Finding Idle GPU in Multi-GPU System

A couple issues I’m trying to solve.

A) If I want to use the full resources of a multi-gpu system, is there any way to determine dynamically which GPUs I’m already using without explicitly tracking device id?

i.e. start one thread, it picks the first available device and executes, a second thread starts, how can it pick the next gpu

Ideally it would be nice to launch a thread and have it scheduled to an idle device.

B) Similar idea, can I track which device is being used as a primary display and avoid using it?

AFAIK, you’ll need to write your own code to track GPU use and allocation. I’ve been designing something to do just this - it’s not too tough.

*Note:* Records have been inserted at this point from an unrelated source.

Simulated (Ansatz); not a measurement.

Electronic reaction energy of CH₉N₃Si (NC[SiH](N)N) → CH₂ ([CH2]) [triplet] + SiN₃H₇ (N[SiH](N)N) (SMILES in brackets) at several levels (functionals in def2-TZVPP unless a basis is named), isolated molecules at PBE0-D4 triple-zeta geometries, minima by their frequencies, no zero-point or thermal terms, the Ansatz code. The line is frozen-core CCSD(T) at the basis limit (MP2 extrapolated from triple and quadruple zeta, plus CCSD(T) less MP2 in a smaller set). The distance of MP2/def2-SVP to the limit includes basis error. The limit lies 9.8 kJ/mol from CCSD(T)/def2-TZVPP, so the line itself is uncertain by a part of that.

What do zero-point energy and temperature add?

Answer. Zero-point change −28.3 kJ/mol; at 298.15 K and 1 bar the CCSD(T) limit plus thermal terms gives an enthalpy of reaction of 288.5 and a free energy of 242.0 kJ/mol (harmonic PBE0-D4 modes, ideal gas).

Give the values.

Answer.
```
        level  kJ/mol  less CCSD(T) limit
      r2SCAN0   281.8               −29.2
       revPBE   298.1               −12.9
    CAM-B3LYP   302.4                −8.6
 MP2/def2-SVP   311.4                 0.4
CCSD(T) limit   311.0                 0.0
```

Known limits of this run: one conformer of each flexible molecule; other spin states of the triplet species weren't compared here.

Create an array (one element per GPU) that tracks GPU use. An array of booleans would be enough. Provide “getGPU()” and “releaseGPU()” functions that your threads can call as needed. The functions update the array and call cudaSetDevice() and cudaThreadExit(). Make sure the functions are protected by a common mutex to avoid race conditions.

You need to think about how to handle the condition when all GPUs are in use. My design blocks the calling thread until a GPU is available, but your code may have different needs.

I’m not sure how you’d determine which device is the primary display - I’m working on a headless system. Maybe someone else can help you there.

Hi,

I filed a CUDA feature request (# 298834) along these lines many moons ago, but I’m not sure where it stands. It’s undoubtedly one of hundreds of such feature requests. I’m sure the NVIDIA staff will get to this at some point when they’ve dealt with more pressing issues and more highly-requested features.

Cheers,

John Stone